Is It Mileage or Time That Determines When to Change Your Oil?
The rule of thumb for oil changes is every 5000 -7500 miles, depending on the manufacturer's recommendation. But what if you do not drive more than 7500 miles for the entire year? If you use the car only for short trips on city streets, particularly in cold weather, you probably should have the oil changed every three months.
Such driving, in which the engine never reaches its proper operating temperature, can cause condensation of water inside the crankcase and dilution of the oil by gasoline.
Water contamination of the oil occurs when moist air is drawn into the crankcase and condenses after the engine is turned off. Frequent short trips increase the amount of condensation.
The water in the crankcase is not harmful, but it can combine with sulfur, a byproduct of combustion, to form sulfurous acid, a weak acid that breaks down the lubricating qualities of the oil.
The fuel contamination is a separate problem. In the carburetors of older engines and even some fuel-injected engines, a richer mix of fuel is sent to the engine on cold starts. Also on cold starts, some gasoline seeps down the cylinder walls into the crankcase. A small amount of gasoline contamination is not harmful, but larger amounts dilute the oil and lower the viscosity-again compromising the oil's lubricating qualities.

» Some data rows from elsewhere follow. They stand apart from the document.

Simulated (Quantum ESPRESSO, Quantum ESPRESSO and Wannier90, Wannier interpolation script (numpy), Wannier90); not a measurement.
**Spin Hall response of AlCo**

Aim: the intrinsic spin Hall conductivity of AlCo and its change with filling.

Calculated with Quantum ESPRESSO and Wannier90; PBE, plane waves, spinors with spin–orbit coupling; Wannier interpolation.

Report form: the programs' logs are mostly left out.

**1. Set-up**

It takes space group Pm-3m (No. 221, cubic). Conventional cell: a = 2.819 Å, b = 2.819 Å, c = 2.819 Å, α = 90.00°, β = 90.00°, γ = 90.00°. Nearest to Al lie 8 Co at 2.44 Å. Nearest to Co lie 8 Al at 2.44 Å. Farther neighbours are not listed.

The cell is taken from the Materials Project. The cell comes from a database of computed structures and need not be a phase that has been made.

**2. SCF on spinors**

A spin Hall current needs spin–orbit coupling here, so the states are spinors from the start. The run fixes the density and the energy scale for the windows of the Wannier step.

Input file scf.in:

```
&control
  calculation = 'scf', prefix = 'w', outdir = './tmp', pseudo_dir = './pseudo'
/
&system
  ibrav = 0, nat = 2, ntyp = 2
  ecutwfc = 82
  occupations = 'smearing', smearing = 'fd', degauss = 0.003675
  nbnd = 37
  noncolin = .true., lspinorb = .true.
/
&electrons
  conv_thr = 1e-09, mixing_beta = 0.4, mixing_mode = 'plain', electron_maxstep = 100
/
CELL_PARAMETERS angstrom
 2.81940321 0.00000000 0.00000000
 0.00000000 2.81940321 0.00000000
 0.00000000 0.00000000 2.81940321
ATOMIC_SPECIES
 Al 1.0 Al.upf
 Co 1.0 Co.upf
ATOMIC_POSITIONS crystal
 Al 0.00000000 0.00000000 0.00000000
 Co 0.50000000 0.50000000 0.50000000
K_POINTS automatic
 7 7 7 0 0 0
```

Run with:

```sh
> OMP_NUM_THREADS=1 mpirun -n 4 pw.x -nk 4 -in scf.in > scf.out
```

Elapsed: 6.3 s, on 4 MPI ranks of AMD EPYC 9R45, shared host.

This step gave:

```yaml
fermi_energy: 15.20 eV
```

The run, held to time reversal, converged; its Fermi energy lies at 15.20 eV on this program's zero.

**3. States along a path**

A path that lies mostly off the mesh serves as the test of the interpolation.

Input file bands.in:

Another problem associated with driving a car only on short trips is that engine deposits tend to increase because the combustion chamber never heats up enough to burn off hard carbon that forms on the piston head and valves. Eventually, this can cause engine ping, because the deposits create localized hot spots inside the combustion chamber that cause the fuel to burn unevenly.
When you drive a car a long distance, the engine, coolant and oil all get quite hot and these contaminants are boiled out of the oil and soot does not form as quickly. If the weather is cold, you need to drive a lot farther, certainly more than 10 miles at freeway speeds, to reach operating temperature.
If you drive mostly on long but infrequent trips, there is nothing wrong with changing your oil every six months or even every year, according to Texaco oil experts.
The final consideration is your car warranty. If the manufacturer specifically requires you to change the oil based on elapsed time, it would probably be worth doing so until the warranty expires. If the engine needed a repair covered under the warranty, a dealer might balk at honoring a claim if the oil changes did not follow the manufacturer's recommendations.